What's to prevent OPEC from manipulating CL?

Discussion in 'Energy Futures' started by scriabinop23, Oct 3, 2006.

  1. Specifically, would there be any downside for an OPEC member to buy massive amounts of contracts to support prices on front month?

    Worst case, they take delivery on the oil and store it. In the meanwhile, spot prices for the entire market are levitated.

    I did some math, and assuming (hopefully correctly) the largest ultra large tankers carry 2.5m barrels, that is equivilent to 2500 CL contracts. Bought or sold at the right time, a tanker or three a day can manipulate the price of oil to the whims and desires of whoever does the manipulating. Total volume of CL front month has been averaging about 10-12k lately. In other words, 5 ULCC tankers trade hands TOTAL every day on NYMEX front month. Quite small # actually.

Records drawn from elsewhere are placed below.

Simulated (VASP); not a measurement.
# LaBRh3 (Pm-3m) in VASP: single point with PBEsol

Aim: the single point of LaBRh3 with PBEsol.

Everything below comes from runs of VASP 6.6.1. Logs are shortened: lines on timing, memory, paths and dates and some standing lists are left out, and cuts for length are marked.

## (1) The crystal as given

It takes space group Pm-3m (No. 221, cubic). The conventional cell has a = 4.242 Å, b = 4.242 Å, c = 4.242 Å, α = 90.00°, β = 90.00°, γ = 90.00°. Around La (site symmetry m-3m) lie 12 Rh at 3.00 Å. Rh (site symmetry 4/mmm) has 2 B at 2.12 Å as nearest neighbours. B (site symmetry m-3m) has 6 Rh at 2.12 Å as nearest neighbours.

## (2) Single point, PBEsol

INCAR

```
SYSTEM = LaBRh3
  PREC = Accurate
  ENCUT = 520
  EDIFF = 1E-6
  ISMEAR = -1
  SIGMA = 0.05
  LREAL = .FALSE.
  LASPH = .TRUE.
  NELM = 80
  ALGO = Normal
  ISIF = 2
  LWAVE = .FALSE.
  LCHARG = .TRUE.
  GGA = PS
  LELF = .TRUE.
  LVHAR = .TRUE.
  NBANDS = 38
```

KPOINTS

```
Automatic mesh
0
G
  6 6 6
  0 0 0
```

    Please debunk my theory with expertise of over the counter transactions that ignore possible nymex price manipulation.
  2. Of course they do......this has been going on during the whole oil price run. What else should they do with their hundreds of billions that are traded through out the world in various markets. They have groups of traders based in Dubai that trade LONG and SHORT positions in oil all the time.

    In my opinion oil will not be able to rally much until after November..........back scratching month in play. :eek:
  3. If you know and believe that, then you'd be crazy NOT to buy every dip on futures due to expire after our elections ...
  4. I will be LONG oil very soon (as a swing trade)....just give it another couple of weeks. I take oil position trades on occasion but I am trading small for at least two more weeks. First you have to get everyone SHORT to then rip there throats out after the elections are over as we then head into winter.
  5. The OTC market for crude (and all other energy products) is much larger than NYMEX.

    Your assumption that "spot prices for the entire market are levitated" is incorrect. Basis risk can't be ignored.

    If OPEC members buy massive amounts of NYMEX front month CL and take delivery where are they going to put it? Have they built/leased storage facilities in Cushing or another deliverable location that the market doesn't know about? There aren't a lot of storage facilities sitting empty waiting for OPEC to call...

    Last but not least, when you try and "manipulate" a market by taking on huge size it's rare that you're able to liquidate your position in an efficient manner. Google Metallgesellschaft for a good example.
  6. There may well be evil cartels manipulating the price of crude, but they are more likely to be in New York than in Dubai or Vienna.
  7. contango


    Crude has historically been backwardated so spot is usually expected to be higher. Why would OPEC take on increased risk of ownership in a declining market...? Besides, OPEC is a representative group of producing countries responsible for only about 30-40% of global production. It takes them ages to agree a production cut and which member countries should bear the cut, considering they're already producing at the lower end of capacity. Imagine the negotiations required to organise large scale contract purchases and which members should pay for them. Imagine the chaos of organising freight and sharing of deliveries and how the market would then squeeze them, safe in the knowledge that they now have to sell even more, considering there is pretty much no storage around these days? If they shifted deliveries they would have to eat the basis because they sure aren't going to recover it in the market at the moment.
  8. Emrosie


    Just a quick note that the average number of CL contracts traded between the NYMEX and ICE has been in a range of 400,000 - 750,000 contracts a day over the past few months.
  9. I know .. should have corrected myself and debunked my own idea -- I was just browsing daily volume as displayed on IB bar charts. Far from accurate. Their chart data can be way off.

    With this taken into account, I can't conceive on how a market like this could be manipulated very much by trading activity.
  10. Emrosie


    In the long-term that market can't be manipulated, but in the short term it certainly can be manipulated.

    There is the "paper" which is the traders calling into the floor, and there are the "locals" or the people that have a physical presence on the floor. The locals will do whatever they can to have the market go in the direction that they want, but this can only really take place on the light volume days. This is very short term manipulation.

    When the paper comes in that's when the locals can get caught, and a large hedge fund can sense that at times and squeeze the locals.

    I've witnessed big locals (those with the real money) attempt to momentum trade. The old Livingston technique, sell 200 lots and if the market moves down hard then sell 500, 1,000, etc. Then massive paper volume comes in to buy, the local is caught, and by the time he tries to get out his bank gets broken. Three very big local nat. gas traders got caught by this in hurricane Katrina and lost everything after being a local nat. gas trader for over 10 years.

    At the end of the day you're exactly right, there is too much liquidity, money, and players in this market to manipulate prices.